Voyage Planning Framework for Autonomous Inland Waterway Vessels: Ship Performance Modelling and Operational Analysis

Doctoral thesis, 2025

Inland waterway transport offers substantial potential to mitigate greenhouse gas emissions and congestion from road freight transport. The development of advanced inland vessels equipped with clean energy systems and a high degree of automation represents a promising direction for future transport networks. Nevertheless, inland waterways are often restricted by shallow water and limited manoeuvring space. Hence, the deployment of full-scale autonomous vessels requires careful consideration of environmental and operational challenges to ensure safety and energy efficiency. To enhance the automation of inland shipping, this thesis provides an in-depth analysis of how shallow and confined water affects ship resistance, manoeuvring, control implementation, and energy efficiency. The aim of this thesis is to develop a holistic simulation framework for ship performance prediction and operational analysis.
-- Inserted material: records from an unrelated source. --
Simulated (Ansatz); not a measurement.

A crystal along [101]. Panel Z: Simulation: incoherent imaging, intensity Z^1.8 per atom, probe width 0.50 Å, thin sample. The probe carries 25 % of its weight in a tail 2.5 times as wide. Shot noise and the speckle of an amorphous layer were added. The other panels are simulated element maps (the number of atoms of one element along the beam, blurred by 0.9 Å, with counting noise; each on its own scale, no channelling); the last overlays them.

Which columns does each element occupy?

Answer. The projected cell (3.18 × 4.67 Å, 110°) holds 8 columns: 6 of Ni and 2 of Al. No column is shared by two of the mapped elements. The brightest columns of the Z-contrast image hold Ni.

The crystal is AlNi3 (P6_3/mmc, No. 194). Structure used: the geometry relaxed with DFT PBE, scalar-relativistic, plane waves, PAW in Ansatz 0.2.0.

The development of such a comprehensive framework requires modelling of vessel characteristics with hydrodynamic and river hydraulic effects. Firstly, this thesis develops a novel ship energy performance model explicitly tailored for resistance and energy consumption prediction of inland waterway vessels. It aims to generate fast and accurate predictions based on a collection of purely empirical methods. Secondly, this thesis develops a Manoeuvring Modelling Group-based manoeuvring model for motion prediction under shallow water and bank effects. Building upon this, a systematic control design was conducted with consideration of ship hydrodynamic characteristics in confined waterways. A comparison of a conventional controller and an advanced model predictive control was performed to evaluate their performance and robustness in tackling path-following tasks under complex environments with various disturbances. With these models and control methods, an integrated voyage planning framework (VPF) is proposed for analysing vessel operations. It captures a vessel’s dynamic performance with energy consumption analysis under coupled interactions between ship hydrodynamics, river hydraulics, and motion control. Based on the analysis of ship energy performance, this thesis proposes a particle swarm optimisation (PSO) module for fuel optimisation in inland waterways.

Validation studies with full-scale trial measurements revealed that the energy performance prediction model achieved promising accuracy, ensuring a mean absolute error below 10% based on finite input parameters. It was also observed that disturbances in inland waterways, such as currents and bank effects, significantly affect a vessel’s course stability, which should be carefully considered in the control system development of autonomous vessels operating in narrow channels. A series of case studies showcased the VPF’s capabilities for enabling a wide range of applications, such as route assessment, evaluation of control design, and operational energy efficiency analysis. It was shown that the PSO-based optimisation achieved an average of 5.7% fuel savings in shallow water operations with water depth-aware speed initialisation methods.